OSI enforcement?

Rick Moen rick at linuxmafia.com
Wed Jan 9 07:45:56 UTC 2008


Quoting John Cowan (cowan at ccil.org):

["FLOSS"]

> I wasn't proposing that the term be used, simply noting that it is in
> fact in use.

Fair enough.  I just wanted to discourage its adoption -- er, make that
"suggest its eradication"; the drawbacks seem obvious to me, but it
can't hurt to mention them.

> Apparently the term "FOSS software" has 43 kghits compared
> to only 6 kghits for "FLOSS software", so if you prefer that version of
> the acronym, by all means use it.  

That has all the same "negative marketing" consequences as "FLOSS",
evading only the accidental comedy about dental hygeine. 

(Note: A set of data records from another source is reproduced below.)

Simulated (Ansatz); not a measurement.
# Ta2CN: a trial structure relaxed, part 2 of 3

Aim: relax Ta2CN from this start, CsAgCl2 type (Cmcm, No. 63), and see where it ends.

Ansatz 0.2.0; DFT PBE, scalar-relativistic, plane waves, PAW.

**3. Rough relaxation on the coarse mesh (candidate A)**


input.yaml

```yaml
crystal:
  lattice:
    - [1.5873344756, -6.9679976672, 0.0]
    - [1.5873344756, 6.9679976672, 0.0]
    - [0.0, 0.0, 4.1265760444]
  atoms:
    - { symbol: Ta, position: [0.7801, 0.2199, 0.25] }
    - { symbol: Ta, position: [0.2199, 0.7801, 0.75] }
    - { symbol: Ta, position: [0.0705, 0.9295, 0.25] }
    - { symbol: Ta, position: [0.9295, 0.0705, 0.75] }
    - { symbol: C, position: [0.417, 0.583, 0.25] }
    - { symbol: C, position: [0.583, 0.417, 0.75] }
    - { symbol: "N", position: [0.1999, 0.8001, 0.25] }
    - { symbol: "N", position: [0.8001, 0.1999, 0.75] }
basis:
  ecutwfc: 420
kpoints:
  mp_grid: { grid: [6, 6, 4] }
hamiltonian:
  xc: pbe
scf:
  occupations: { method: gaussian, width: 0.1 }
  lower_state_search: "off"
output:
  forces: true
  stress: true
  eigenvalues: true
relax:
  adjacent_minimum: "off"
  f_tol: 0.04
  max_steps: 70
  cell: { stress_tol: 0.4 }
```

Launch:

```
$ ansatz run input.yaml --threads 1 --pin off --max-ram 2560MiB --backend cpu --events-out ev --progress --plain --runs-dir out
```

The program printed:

No, personally, when I wish to talk about free / open-source software, I
just say "free / open-source software".


> RMS seems to disagree with you (and me); he feels it quite appropriate
> to tell people not to use proprietary software on a number of different
> grounds, partly depending on which people they are.  And he is the
> unquestioned ideological leader of the Free Software movement (a role
> with no current counterpart in the Open Source movement, significantly).

Acknowledged -- and he's a friend of mine whom I've had as a houseguest
numerous times -- but I think it would be remiss of me to allow that 
implication that he speaks for me in that particular, as in some others,
to pass without dissenting comment.

There _are_ circumstances and ways in which letting people know about
the inherent drawbacks of proprietary code _does_ work -- and (as I hope
you'll spot as a recurring theme) doing that is equally an open-source
gesture as a free-software one.  I merely note that the particular
action you cite -- licence advocacy -- doesn't work, and is a bad idea
primarily for that reason.


> It is evident, though, that some proprietary software has no FOSS
> counterpart, or only a technically inferior one..  In that case, do you
> or do you not recommend its use?

I'm really not actually trying to be coy, here, but -- the question
doesn't tend to arise.  I'd speculate that other people for whom it
does, must be going out of their way to find opportunities to comment on
other people's business, and I rarely do.  That is, I cannot offhand
recall a single occasion on which someone asked my opinion on such a
choice, nor did I volunteer it.

I _can_ say that I adopted Mozilla Communicator for Linux (as opposed to
merely playing with it) around when it hit 0.9.0 in place of proprietary
alternatives (primarily Netscape Communicator) despite it being a beta
and theoretically rather raw code, and that part of the attraction was
that it removed the final piece of proprietary code from my workstation.
I'll also add that I've on a number of occasions eschewed an entire
category of software that's available only in proprietary form (e.g.,
Google Earth and similar things, and any number of Web 2.0
contraptions), and not been willing to consider those categories until
there are open-source offerings.  Whether that's an ideological or
practical preference is a matter of perspective -- and, more to the
point, is equally an open source position as it is a free-software one.